WE ARE all familiar with the plethora of performances before Easter by early-music groups of Passions drawn from the canonical Gospels. What would Lent be without the St Matthew and the St John? Now a Scottish Baroque group, the Dunedin Consort, brings a distinctive Baroque flavour to an entirely new work, Tansy Davies’s The Passion of Mary Magdalene, given its première in the Barbican Hall in London last week.
“Dunedin approached me about five years ago with the idea of commissioning a Passion from the perspective of Mary Magdalene,” explains Davies. “I have always been drawn to her as a mystical figure; so I instantly loved the idea. She was one of Jesus’s most significant disciples, particularly noted for being the first witness to the resurrection, and entrusted with announcing it to the other apostles.
“The Baroque instruments bring with them a host of radiant harmonics and earthy sounds, bringing an otherworldliness which affects everything.”
The work can also be performed on modern instruments, but gut strings and instruments such as bass lute, harpsichord, and recorders, together with smaller forces (there are only nine singers here), add an intimacy sometimes lacking in larger modern performances. The electric guitar makes for an interesting tonal palette.
The text is the composer’s own, assembled from three main threads: ancient, mostly Coptic texts, such as the Gospels of Mary and Thomas; the canonical Gospels; and the poetry of Ruth Fainlight (born 1960).
Running at 85 minutes without a break, the work is divided into eight Climates, a word taken from the Gospel of Mary describing the soul’s journey to ascension as it passes through seven trials. The narrative follows the traditional path, through Jesus’s healing of a possessed boy, to his own betrayal, trial, and crucifixion, and lastly to his meeting with Mary Magdalene outside the tomb.

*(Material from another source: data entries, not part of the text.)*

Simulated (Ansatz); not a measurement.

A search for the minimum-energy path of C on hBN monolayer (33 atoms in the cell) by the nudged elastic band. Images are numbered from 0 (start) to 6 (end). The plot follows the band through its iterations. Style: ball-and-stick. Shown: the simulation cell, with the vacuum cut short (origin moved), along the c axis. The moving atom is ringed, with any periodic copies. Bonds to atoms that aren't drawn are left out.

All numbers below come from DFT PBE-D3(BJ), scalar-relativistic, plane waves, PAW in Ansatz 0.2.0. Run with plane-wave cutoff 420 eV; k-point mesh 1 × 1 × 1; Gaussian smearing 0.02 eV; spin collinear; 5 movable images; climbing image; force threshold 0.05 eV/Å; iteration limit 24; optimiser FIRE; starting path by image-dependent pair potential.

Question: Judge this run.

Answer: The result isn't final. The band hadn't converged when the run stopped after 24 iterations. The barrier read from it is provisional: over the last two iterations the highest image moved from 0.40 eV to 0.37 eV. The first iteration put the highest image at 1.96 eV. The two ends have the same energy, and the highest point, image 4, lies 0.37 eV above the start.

Two main figures, Mary Magdalene and Jesus, are supported, as in traditional Passion settings, by a chorus who take various roles and comment on the action. The three women of the Sophia Oracle sing a prologue and reappear at various points, their block chords an interesting textural contrast to Mary’s more melodic lines.
Marcus Farnsworth was an authoritative and mellifluous Jesus from his very first entry, where he silenced a demon with a sharp “Shut up!” The soprano Anna Dennis’s Magdalene was totally compelling, provoking both awe and sympathy at different points, though some might find the eroticism of her beautifully sung “Jesus, how much I love Your beautiful body”, with its echoes of the communion service, shocking. The whole was superbly presented, driven by John Butt’s flexible and sympathetic direction. This listener was gripped throughout.
There is a further performance on 8 August in the Edinburgh International Festival. I hope that it will be the first of many: the work deserves them.